The library is available on GitHub: https://github.com/CogitatorTech/ordered
So a list is ordered, but can be sorted or not. A set is unordered but sorted. I guess a priority queue is ordered and sorted.
One might qualify such as "system-ordered", or in the Python insert-ordered dict, qualify with "insertion-ordered", though hash tables in general are sort of a melange of hash-ordering. The same container may also support efficient iteration in multiple orders (e.g., trees often support key order as well as another order, like VM/node pool slot number order).
So, in this context (where things are obviously elements of a computer program), it isn't obvious that hair-splitting over ordered vs. sorted in their purest senses is very helpful when what is really missing is qualification.
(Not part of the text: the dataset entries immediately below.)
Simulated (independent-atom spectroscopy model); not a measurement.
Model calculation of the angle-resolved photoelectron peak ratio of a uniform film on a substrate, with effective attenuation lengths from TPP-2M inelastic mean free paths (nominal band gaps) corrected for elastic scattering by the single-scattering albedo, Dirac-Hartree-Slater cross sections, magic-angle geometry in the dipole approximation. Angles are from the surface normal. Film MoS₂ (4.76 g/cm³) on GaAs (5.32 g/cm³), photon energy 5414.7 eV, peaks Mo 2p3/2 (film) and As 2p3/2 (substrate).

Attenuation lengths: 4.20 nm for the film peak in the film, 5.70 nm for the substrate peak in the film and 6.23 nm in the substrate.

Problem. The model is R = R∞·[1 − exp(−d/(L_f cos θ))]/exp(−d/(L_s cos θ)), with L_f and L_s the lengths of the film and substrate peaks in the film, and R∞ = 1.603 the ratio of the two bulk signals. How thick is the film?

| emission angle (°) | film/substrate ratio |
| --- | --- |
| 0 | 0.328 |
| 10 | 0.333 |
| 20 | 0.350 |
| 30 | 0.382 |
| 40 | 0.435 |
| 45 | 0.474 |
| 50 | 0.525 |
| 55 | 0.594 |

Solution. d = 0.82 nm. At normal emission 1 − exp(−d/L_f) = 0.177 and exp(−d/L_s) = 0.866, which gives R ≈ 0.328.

Of course, like in many things, people tend to name computer program elements after their abstractions. This is where confusion often comes from (and not just in computing!) .. borrowing the names without all the properties (or maybe with more properties, as in this case, though that is all probably a bit iffy with the frailty of how you enumerate/decompose properties).
EDIT: In a similar way, in a realized computer, almost any "set" representation can also be a "map". You just add satellite data. Even a bit-vector can have a "parallel vector" with satellite data you access after the bits (which could even be pointful in terms of cache access). This can cause similar confusions to the "ordered" vs. "sorted" stuff.